Review Summary: A run-of-the-mill best-of, with a host of album saving features.
In today’s world, is there really any room for a “best-of” album? The relevance for this type of record feels both antiquated and alien when placed in society’s disposable ethic. In fact, even though music comes in vast amounts these days, and in quick succession, it’s as quickly forgotten about in a lot of cases. So why bother with a compilation that was designed at birth to be a corporate cash-grab for its labels when you can easily listen to something else or go straight for the artist’s “proper” albums? The truth is there isn’t a great deal of incentive to a lot of them. However, in the last 10 or so years, there has been a key perk to picking up a copy of some bands/artists best-of albums, and it tends to be an added bonus disc. While the actual disc you’re buying is about as useful as a coaster for your favourite drink, the additional disc can occasionally hold a surprising amount of depth and replay value. One such example is Rammstein’s 2011 best-of compilation Made In Germany
If you’re a fan of heavy music, the chances of you not knowing who Rammstein are at this point are pretty slim; even if you haven’t actually heard their music, you’ll know the name. Yes, if there was ever a band to celebrate their illustrious career, it’s these guys: 6 albums that hold up to an intimidatingly high standard; spread across two decades, with a near countless amount of stadium shattering singles. Since their hiatus, the band have spent a fair amount of time releasing live albums and this very LP, just for the sake of taking a step back to celebrate and admire it all. The main disc contains the hit numbers from their career, and gives little space for anything other than the best the band can offer. The most obvious thing you’ll notice is Mutter
dominates the biggest piece of the track list – for fairly obvious reasons. However, they try and squeeze as much onto the list as possible: the likes of Rosenrot
take the biggest hits for the team, only getting a track apiece from those albums, while the rest of the songs on here come from their more popular records. As much as I could grumble at the fact Mutter
might get a little bit too much exposure on here, it’s understandable that they’d put a heavy emphasis on, arguably, their most successful album to date; and the track list as a whole represents why these guys are one of the top runners in the game today. There’s also the inclusion of a previously unreleased track, in the form of “Mein Land”, a quick and energetic track which holds all the great hallmarks of the band, and is an excellent addition to the band’s canon.

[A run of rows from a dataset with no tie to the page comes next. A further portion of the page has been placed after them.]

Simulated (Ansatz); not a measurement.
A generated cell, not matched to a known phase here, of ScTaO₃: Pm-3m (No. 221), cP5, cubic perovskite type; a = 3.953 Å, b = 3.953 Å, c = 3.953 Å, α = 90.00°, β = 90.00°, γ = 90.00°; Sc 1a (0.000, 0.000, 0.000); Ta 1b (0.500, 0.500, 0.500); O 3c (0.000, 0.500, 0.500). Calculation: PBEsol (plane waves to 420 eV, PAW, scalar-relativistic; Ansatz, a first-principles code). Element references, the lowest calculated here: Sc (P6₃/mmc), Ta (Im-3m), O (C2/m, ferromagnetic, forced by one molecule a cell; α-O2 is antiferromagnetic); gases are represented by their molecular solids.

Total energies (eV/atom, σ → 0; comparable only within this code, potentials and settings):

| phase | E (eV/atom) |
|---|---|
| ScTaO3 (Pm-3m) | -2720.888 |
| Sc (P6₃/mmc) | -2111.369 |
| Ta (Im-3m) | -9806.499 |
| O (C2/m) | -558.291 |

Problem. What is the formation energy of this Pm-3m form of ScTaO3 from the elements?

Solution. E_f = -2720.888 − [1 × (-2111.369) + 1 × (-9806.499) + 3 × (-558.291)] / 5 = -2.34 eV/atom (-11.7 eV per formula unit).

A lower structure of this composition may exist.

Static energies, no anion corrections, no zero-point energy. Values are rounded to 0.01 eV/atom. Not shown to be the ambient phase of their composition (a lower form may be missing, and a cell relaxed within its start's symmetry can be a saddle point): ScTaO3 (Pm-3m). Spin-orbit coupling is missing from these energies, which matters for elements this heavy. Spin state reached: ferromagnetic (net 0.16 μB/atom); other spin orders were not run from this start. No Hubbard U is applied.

However, the whole reason any fan of the band should be checking this package out is because of the second disc, which features a trove of remixes from various artists that Rammstein hand-picked to do the job. There’s an eclectic range of artists on here: from Faith No More and Pet Shop Boys to Scooter and Junkie XL, you’ll be taken back by the variety. And for the most part, this half of Made in Germany
is well worth the parting cash. Jacob Hellner’s remix of “Du Hast” is an excellently dank rendition of the song, and manages to bring out a different level of industrial coldness to it; while Clawfinger’s Djent-y guitar tones and spastic drum beats stand out, blending a heavier aesthetic with an equal amount of epic-melody in mind, making it one of the finest remixes on here. Hell, even Scooter’s “Pussy” version brings a bigger tongue-in-cheek tone to the track than its original, and is something you can’t help but smile at. Occasionally you’ll stumble across a track that doesn’t do a great deal though: WestBam’s “Links 2-3-4” is a dull slog and suffers from a pretty poor production choice; the same can be said for Sono’s “Mutter” remix, which spends more time trying to saturate the listener in dull ambient electronics, than utilizing the potential of the song. Luckily, these moments are few and far between, with a great selection of takes on some of Rammstein’s finest tunes.
The bottom line is that the standard version of this album is effectively useless, and is only worth checking if you’re one of the few people not to have heard the band by now – to which I’d still highly recommend listening to the proper albums than this. No, if you’re going to check this out, get the 2-disc, or stream the 2-disc version, for the remix side of the album (and the new song from the first disc). It’s here where you’ll find your money’s worth and the most enjoyment. While a couple of the tracks fall a little flat, or don’t offer a decent enough take on the track at hand, the majority of the remixes here are great and are enjoyable pieces to go back to.
EDITIONS: 2-disc CD//1̶-̶d̶i̶s̶c̶ ̶C̶D̶//2̶ ̶C̶D̶+̶3̶-̶D̶V̶D̶ ̶D̶e̶l̶u̶x̶e̶
PACKAGING: 2-disc comes in an 8 panel digi-pak, with a variant of one of the six members to cover the album’s front cover.
SPECIAL EDITION: The ultimate edition of this package contains the standard disc, remix disc and three DVDs, which have making-of and music videos.